Many supporters of corporate globalization argue that transnational investment by companies like Coke is actually beneficial and claim that groups like Mass. Global Action are just protectionist rackets, trying to deny people in the third world jobs. In response, Foltz said that, “our campaigns are linked to grassroots campaigns in both Colombia and India. Giant transnational corporations like Coke can go into countries like India and deprive people of their livelihood, their traditional way of life on the land. Corporate globalization actually makes it harder for these people to survive. Coke may provide jobs, but at what price?”

Jason Pramas, also of Mass. Global Action, said of their goals in these two campaigns, “In the short run, we’d like to see the establishment in Colombia of an independent commission--that is, one without Coke representatives on it--to look into the atrocities occurring in that country. We’d also like to see the shut-down of Coke’s bottling plants in India, where they are depriving people of water for basic human needs to make a beverage that doesn’t do much for people’s health.”

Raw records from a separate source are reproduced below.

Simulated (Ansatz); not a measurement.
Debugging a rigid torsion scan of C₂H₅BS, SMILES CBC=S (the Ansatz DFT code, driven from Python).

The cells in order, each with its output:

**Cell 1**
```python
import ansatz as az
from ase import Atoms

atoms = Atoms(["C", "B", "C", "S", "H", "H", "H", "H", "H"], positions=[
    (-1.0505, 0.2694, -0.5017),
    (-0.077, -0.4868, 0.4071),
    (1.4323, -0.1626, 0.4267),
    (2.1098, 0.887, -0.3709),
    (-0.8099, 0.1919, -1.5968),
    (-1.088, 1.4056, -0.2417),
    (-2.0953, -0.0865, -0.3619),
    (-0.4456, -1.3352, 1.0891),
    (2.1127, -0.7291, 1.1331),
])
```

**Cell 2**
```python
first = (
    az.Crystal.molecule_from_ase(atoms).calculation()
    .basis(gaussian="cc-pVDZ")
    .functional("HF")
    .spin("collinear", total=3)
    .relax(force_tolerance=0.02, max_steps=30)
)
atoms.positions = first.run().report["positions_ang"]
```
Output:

Coke also has critics for their actions closer to home. Josh Golin of the Campaign for a Commercial-Free Childhood (http://www.commercialfreechildhood.org ) described Coke as “a company that markets nutritionally worthless products to kids, which helps to fuel the childhood obesity epidemic. Coke claims they don’t market to children under twelve, but they advertise on American Idol, one of the most popular shows among children; they put their soda machines into schools and have lobbied against policies that would get soda out of schools; and they make toys for children as young as two, like little Cola-Cola cars, a Coca-Cola Barbie, and a Coca-Cola checker set.”

Golin said Coke’ shady practices abroad were not unconnected with their shady practices at home: “When corporations have unrestrained power, they exploit vulnerable populations--in Colombia it’s workers, here it’s children.”

Golin said that one of the long-term goals of the Campaign for a Commercial-Free Childhood is, “to get people to consider people the way companies market to children as part of the question of social responsibility, in addition to questions about the environment and labor rights. People don’t think about marketing to kids now, and until that happens, these companies won’t change.”

The picket, although small, was part of a build-up for a larger action next week, when members of the Make TIAA-CREF Ethical Coalition will attend TIAA-CREF’s annual stockholder meeting to press it to divest from socially irresponsible corporations, including not just Wal-Mart and Coke, but other companies such as Nike (notorious for sweatshop production), Altria (formerly Philip Morris, the cigarette manufacturer), Unocal (an oil company which does business with the pariah military regime of Burma), and Costco (which is illegally building warehouses on historically important sites in Mexico). Particularly galling to activists is the fact that not only does TIAA-CREF, a pension fund for professors, teachers and other educators, have money invested in Coca-Cola stock, but they include Coke in their supposedly socially responsible “Social Choice” accounts. According to Golin, the Make TIAA-CREF Ethical Coalition sent TIAA-CREF a letter about these socially irresponsible investment practices in February and has yet to receive a reply.

Foltz explained the strategic thinking behind the campaign targeting TIAA-CREF: “If major institutional investors like TIAA-CREF withdraw their investments from companies like Coke, it sends a message to corporations that they need to change their practices. Targeting such institutional investments is a point of leverage that can be very powerful.”